Bramlett v. Phillips

OPINION ON MOTION FOR REHEARING

PATRICK A. PIRTLE, Justice.

Remaining convinced that our prior disposition was correct, we deny Appellee’s motion for rehearing with these additional comments. Appellee, Benny P. Phillips, M.D., has filed a motion for rehearing contending that this Court erred in three ways in rendering its judgment and opinion of January 4, 2012.1 First, Appellee contends this Court lacked any jurisdiction to review the trial court’s 2009 judgment. Second, Appellee contends this Court erred in concluding the trial court erred by “vacating” its earlier 2005 judgment. Finally, Appellee contends this Court erred in ordering a recalculation of damages. We write briefly to address Appellee’s misconceptions concerning the judgment of this Court.

Appellate Jurisdiction

Appellee’s motion for rehearing rehashes the same arguments heretofore presented to this Court concerning our jurisdiction in this case. Those issues were fully addressed by this Court’s opinion of September 2, 2010, and we are unpersuaded to change our previous decision.2

Vacated Judgment

Appellee next contends this Court erred in concluding the trial court erred in “vacating” the 2005 judgment. In part, Ap-pellee contends this Court’s opinion of January 4, 2012, conflicts with the Texas Supreme Court’s opinion in In re Columbia Med. Ctr. of Las Colinas, 306 S.W.3d 246, 248 (Tex.2010), because it fails to allow the trial court to give “full effect” to the opinion, judgment and mandate of the Texas Supreme Court in Phillips v. Bram-lett, 288 S.W.3d 876 (Tex.2009). Appellee contends the Supreme Court’s decision cannot be given “full effect” without vacating the “decretal damage paragraphs” contained in the 2005 judgment.3

First, Las Colinas is clearly distinguishable from the case at hand. In Las Coli-nas, following the Supreme Court’s reversal of another portion of the damages award, the trial court refused a defense request to reduce exemplary damages in accordance with the statutory cap requiring that exemplary damages be capped in accordance with a ratio to actual damages. The Supreme Court reasoned that, although their earlier judgment did not specifically address the issue of exemplary damages, the trial court was required, as a matter of law, to reduce exemplary damages in accordance with the statutory cap. Because the trial court abused its discretion by failing to reduce the exemplary damages award in compliance with the statutory cap, it failed to give “full effect” to the Supreme Court’s judgment. Here, the trial court was not faced with a mandatory statutory obligation to delete the “de-cretal damage paragraphs” and their inclusion does not conflict with the Supreme Court’s decision in any way. More importantly, even applying the principles of Las Colinas, vacating the 2005 judgment is not necessary to give full effect to the Supreme Court’s judgment.

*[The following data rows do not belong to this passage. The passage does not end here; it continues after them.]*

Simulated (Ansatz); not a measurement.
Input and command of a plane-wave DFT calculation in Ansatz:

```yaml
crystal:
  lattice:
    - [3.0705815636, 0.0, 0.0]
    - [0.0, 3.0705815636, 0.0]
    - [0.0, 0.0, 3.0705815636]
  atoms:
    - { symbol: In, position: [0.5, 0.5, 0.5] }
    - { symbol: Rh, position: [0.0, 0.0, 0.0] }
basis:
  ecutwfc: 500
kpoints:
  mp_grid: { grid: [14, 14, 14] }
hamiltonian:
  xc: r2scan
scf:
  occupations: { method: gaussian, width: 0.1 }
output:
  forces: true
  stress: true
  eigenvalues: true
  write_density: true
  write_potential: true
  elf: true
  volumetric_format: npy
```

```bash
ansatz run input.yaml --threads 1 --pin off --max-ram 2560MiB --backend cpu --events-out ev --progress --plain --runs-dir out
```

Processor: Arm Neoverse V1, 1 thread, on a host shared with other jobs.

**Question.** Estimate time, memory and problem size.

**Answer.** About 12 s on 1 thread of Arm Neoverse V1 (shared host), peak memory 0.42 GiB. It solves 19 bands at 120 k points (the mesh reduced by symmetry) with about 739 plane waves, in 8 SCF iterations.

*317Recalculation of Damages

Finally, regarding the recalculation of damages, Appellee contends this Court erred in two ways: (1) by requiring the trial court to “extensively calculate or recalculate damages” and (2) by ordering that the date for determination of the statutory cap4 and commencement of post-judgment interest is the date of the original judgment. We will address Appellee’s concerns in reverse order.

First, both parties agree that the same date should be used for the determination of the section 11.02(a) statutory cap and the commencement of post-judgment interest. Starting with that premise, we must determine if the statutory provisions regarding these two dates are in conflict. The section 11.02(a) cap is based on the consumer price index as of the “time at which damages subject to such limits are awarded by final judgment or settlement.” See art. 4590i, § 11.04. Similarly, the statute governing post-judgment interest requires that accrual begin on the “date the judgment is rendered.... ” Tex. Fin.Code Ann. § 304.005(a) (West 2006). While not identically worded, the clear import of these statutes is that each statute is triggered by the date the trial court grants judgment in favor of one party and against another.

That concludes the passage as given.